Teradata Statistics – The USING option in Teradata 14
Teradata 14.00 comes with three improvements, allowing you to tailor the collection of statistics more specifically to your needs:
COLLECT STATISTICS USING SAMPLE n PERCENT COLUMN(column_name) ON table_name;
COLLECT STATISTICS USING MAXINTERBALS n COLUMN(column_name) ON table_name;
COLLECT STATISTICS USING MAXVALUELENGTH n COLUMN(column_name) ON table_name;
The USING SAMPLE option
Although SAMPLE statistics have been available for a while, one global percentage of table rows to be used for sampling was set for all statistics. Starting with Teradata 14.00, you can set a different sample size for each collection statement.
The USING MAXVALUELENGTH option
There is a restriction on how many bytes of a column (starting with the most-left character) are considered when creating the Teradata statistics information.
Teradata 14.00 shifted the threshold of differentiation between individual row entries from 16 to 25 bytes, but still the columns consuming more bytes, are being regarded as equal. Furthermore, in the case of character columns, no padding with spaces takes place anymore. Padding unnecessarily took space before Teradata 14.00 and occurred for all row entries consuming fewer than the threshold level of bytes.
Even if the default value is now 25 bytes, you may be confronted with wider columns – such as VARCHAR(2000) – where the majority of entries differ in details at the far right end of the string.
Capturing the true difference between such entries requires that all characters from a position beyond 25 and up to 2000 should be considered for histogram creation, etc. In such cases, the MAXVALUELENGTH option is useful, by allowing you to increase the number of considered bytes.

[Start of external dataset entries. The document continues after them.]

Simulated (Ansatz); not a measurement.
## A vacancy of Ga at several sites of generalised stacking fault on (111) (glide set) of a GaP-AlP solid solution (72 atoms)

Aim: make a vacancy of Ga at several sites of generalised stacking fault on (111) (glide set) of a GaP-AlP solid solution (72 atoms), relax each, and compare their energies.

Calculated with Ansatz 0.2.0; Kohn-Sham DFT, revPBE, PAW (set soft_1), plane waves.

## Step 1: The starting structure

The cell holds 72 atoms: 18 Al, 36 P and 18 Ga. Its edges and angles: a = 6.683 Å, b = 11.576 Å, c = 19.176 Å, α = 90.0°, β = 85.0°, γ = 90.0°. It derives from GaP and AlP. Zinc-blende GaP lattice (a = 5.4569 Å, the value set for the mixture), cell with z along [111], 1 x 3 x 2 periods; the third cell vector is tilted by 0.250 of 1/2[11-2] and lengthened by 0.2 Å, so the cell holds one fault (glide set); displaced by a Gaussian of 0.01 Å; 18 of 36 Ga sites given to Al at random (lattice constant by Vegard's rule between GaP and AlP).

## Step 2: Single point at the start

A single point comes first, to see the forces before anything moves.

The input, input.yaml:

The USING MAXINTERVALS option
Another new Teradata statistics feature is related to the number of intervals being used for building the statistics histogram. In such a histogram, each interval contains the most frequent value plus the record count for this value available in the interval.
While in previous releases the histogram class number was a fixed value (default value currently on Teradata 14 is 250 intervals), now you can choose a value between 0 and 500. Why might it be useful to change the number of intervals?
Slicing the standard histogram finer, i.e. allowing for more classes, increases the likelihood of catching local concentrations of values. This will be of great help for the optimizer when the overall distribution of row entries shows many local sharp peaks and valleys narrowly concentrated on a small area of the entire range of possible values. Catching them all in one histogram class is somewhat distorting.